Homeless man shot near White House

The Militant January 16, 1995
BY BRIAN WILLIAMS

WASHINGTON, D.C. USA - U.S. Park Police officer shot and critically wounded a 33-year-old homeless man, Marcelino Corniel, as he stood in front of the White House on the morning of December 20. He died from his wounds a day later.

In a scene captured on video and broadcast on television, Corniel was standing on the sidewalk with a knife taped to his left hand pointing to the ground. He was surrounded by three U.S. Park Police officers and two Secret Service agents who were pointing their 9 mm handguns at him.

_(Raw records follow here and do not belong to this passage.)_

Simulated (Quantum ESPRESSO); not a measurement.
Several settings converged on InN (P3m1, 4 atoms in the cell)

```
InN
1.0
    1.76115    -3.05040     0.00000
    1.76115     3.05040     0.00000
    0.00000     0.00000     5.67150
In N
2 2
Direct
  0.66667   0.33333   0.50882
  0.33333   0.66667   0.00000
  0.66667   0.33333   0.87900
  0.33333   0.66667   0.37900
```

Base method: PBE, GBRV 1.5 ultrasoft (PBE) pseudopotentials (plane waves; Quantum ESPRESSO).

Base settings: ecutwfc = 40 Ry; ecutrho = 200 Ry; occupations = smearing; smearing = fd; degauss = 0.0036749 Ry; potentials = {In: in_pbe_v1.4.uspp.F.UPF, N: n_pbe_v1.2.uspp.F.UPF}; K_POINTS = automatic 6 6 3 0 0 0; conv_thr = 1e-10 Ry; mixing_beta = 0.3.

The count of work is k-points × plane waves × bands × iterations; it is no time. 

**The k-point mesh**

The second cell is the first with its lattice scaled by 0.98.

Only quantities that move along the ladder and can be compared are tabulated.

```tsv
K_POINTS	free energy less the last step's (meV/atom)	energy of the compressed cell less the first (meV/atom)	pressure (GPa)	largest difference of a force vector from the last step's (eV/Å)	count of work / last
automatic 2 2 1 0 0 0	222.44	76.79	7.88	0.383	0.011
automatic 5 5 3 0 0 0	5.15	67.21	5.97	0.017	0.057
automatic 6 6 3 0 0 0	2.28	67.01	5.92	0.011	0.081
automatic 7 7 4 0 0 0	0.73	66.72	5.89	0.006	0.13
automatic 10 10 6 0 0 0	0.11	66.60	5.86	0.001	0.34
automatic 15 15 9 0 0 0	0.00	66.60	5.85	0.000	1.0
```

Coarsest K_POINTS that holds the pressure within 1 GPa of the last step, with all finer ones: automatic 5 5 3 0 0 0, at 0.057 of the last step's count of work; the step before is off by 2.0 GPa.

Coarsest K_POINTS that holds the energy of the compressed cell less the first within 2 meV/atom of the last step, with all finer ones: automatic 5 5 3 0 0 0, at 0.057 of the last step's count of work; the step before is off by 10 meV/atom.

Corniel, who had burn scars over about 70 percent of his body from a previous car accident, was apparently angry over the constant harassment he and other homeless people face from the police patrolling Lafayette Park across the street from the White House. According to other individuals in the park, Corniel was upset that Park Police had removed two lockers belonging to three homeless friends. The cops had also taken away his blankets. Just that morning, one of them had kicked and prodded Corniel with his nightstick.

Robert Hines, a Park Police spokesman, called the shooting "appropriate." "I'm certainly not going to stand here and second guess the decision a law enforcement officer made...and neither is the president or anybody here," said White House press secretary Dee Dee Myers.

The day after the shooting and just hours before he died, Corniel was charged with assaulting a federal police officer.

Three other Lafayette Square protesters filed a suit in U.S. District Court December 22 demanding that the police stop harassing demonstrators and homeless people there. William Thomas, one of the people who filed the suit, stated that cops regularly kick people who sleep in the park and jab them with batons, supposedly to enforce a prohibition against camping.